Ron Baron, founder and CEO of Baron Capital Management, held his annual investor summit in New York City on Friday. (Photo: Chip East, Bloomberg News)
Investment conferences are frequently a dull affair. Not so at Baron Capital Group’s annual gathering in New York City.
This year’s event, held at the luxurious Metropolitan Opera House on Friday, featured a series of A-list celebrity appearances, including performances by cast members from Broadway’s Hamilton, actor Hugh Jackman, and comedian Louis C.K.
The conference, of course, also included presentations on Baron’s investing approach and yearly returns. The morning agenda was filled with speeches by CEOs of four businesses backed by the firm: Bio-Techne Corporation, a biotechnology holding company; Douglas Emmett, which buys commercial real estate in California and Hawaii; Bright Horizons Family Solutions, a childcare provider; and IDEXX Laboratories, a manufacturer of veterinary healthcare products.

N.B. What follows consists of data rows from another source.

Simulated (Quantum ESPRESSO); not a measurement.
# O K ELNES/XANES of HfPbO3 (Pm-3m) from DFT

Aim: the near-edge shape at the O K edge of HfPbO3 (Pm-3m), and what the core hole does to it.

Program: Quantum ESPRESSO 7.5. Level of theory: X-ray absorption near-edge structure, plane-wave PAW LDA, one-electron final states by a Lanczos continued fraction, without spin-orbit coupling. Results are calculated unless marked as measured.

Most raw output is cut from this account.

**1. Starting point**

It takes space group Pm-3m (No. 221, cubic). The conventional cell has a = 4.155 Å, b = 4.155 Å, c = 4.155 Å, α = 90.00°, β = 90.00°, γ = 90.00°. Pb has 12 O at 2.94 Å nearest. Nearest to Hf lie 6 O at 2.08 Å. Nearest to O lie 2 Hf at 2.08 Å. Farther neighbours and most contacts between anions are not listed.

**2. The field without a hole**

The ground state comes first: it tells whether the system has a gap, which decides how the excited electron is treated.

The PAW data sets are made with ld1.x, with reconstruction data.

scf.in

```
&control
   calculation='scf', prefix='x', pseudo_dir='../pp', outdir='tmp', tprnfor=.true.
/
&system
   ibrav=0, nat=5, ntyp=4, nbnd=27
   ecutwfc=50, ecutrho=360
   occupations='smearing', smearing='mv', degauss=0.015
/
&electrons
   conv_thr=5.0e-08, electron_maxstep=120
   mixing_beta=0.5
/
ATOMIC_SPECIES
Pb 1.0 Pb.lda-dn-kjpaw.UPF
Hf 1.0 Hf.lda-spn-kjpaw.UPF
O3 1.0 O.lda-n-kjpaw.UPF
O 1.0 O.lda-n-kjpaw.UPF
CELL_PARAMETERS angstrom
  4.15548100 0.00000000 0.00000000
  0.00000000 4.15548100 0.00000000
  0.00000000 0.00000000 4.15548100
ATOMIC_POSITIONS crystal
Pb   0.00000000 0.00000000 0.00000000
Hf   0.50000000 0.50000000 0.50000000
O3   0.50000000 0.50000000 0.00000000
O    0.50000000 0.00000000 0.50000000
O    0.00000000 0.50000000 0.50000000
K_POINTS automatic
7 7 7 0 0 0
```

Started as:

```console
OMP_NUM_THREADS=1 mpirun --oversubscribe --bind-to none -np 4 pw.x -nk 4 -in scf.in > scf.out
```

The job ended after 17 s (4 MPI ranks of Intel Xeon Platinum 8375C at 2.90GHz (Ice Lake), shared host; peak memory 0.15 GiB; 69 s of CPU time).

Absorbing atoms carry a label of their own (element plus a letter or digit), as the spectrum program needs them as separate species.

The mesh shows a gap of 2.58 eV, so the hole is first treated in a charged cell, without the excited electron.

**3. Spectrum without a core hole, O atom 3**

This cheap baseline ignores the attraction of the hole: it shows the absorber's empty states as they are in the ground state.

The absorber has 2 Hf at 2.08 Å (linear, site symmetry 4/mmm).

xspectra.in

Baron Capital, founded by Ron Baron in 1982, is known for its long-term approach to stock-picking. The strategy has paid off well. The firm now holds $22 billion in assets under management, and Baron himself is worth an even $2 billion, according to FORBES’ real-time rankings of the world’s richest people. A New Jersey native, he initially went to law school, but dropped out a semester shy of graduating and switched to a career on Wall Street.
In the afternoon, Baron’s portfolio managers discussed their respective strategies on a panel moderated by Amy Chasen, the firm’s director of research. Noting the lack of diversity on stage—all nine of the portfolio managers were white men, save for Chasen and Linda Martinson, Baron’s president and COO, who were seated on opposite ends of the stage—Ron Baron attempted to play off the awkward imbalance. “We get these complaints all the time about not having enough women out here, so we sandwiched it,” he said.
Later on Friday, in Baron’s address to the 5,000-person audience, he spoke about the day’s theme, “exceptional takes time,” highlighting America’s history of innovation and subsequent prosperity. He also implicitly challenged the messaging of Republican presidential nominee Donald Trump, commenting, “America is great. We can’t understand how somebody would say something different.” He then went on to discuss the importance of celebrating immigrants, referencing the high proportion of his employees who are either first or second generation citizens.
Though he stopped short of making an explicit political endorsement, Baron urged his investors to take action on Election Day. “I would like to leave you with one message,” he said at the conclusion of his talk. “Please vote.”